The price of iron ore is down by a quarter since its all-time high in 2011. Some of that fall is likely to be reversed fairly soon - the springtime construction season is beginning in China, which consumes about 60 per cent of the world's shipped ore. But even at the current price, efficient miners are running operating profit margins around 50 per cent. That should be too high for investors' comfort.
Those high margins mean the mining industry could be renamed the iron ore industry. The commodity accounted for about 63 per cent of the big five miners' operating profit in 2011, UBS estimates, up from 19 per cent a decade ago. Leave out Xstrata, which lacks an iron ore business, and the figure is even higher.
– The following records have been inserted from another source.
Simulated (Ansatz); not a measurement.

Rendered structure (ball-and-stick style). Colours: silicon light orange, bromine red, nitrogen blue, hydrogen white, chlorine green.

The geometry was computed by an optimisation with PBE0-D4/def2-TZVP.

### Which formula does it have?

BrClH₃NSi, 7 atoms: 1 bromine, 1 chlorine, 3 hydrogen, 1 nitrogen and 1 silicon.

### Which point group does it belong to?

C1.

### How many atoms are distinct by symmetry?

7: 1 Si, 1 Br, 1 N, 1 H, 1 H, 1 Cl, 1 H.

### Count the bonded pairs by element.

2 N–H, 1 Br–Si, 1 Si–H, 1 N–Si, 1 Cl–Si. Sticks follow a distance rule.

Of course, a decade ago, a tonne of the stuff went for about $20 - at the low end of a century-long $20-40 range (after adjusting for inflation, according to UBS). Some increase was necessary to make massive new investments profitable, but something much lower than today's $140 would serve that purpose.
The massive price increase has nothing to do with fundamental scarcity. There are abundant high-quality deposits close to the earth's surface. Global production grew at a 7 per cent annual rate over the past 10 years (the rate for oil and gas is more like 2 per cent). Miners can keep up the pace. BHP Billiton and Rio Tinto are well on the way to adding more than 300 million tonnes of new annual iron ore production over the next decade - equivalent to about 30 per cent of current global seaborne trade.
Up to now, rampant Chinese demand has more than matched that new supply and years of global monetary ease have turned a small deficit into a profit bonanza for miners. Eventually, though, the industry's good times will end, thanks to some combination of slowing demand growth from China, a change in monetary regimes and more aggressive resource nationalism (higher taxes and royalties, in plain English).
Investors should be under no illusions. Even after the recent price fall, iron is preternaturally hot. "Diversified" miners look anything but.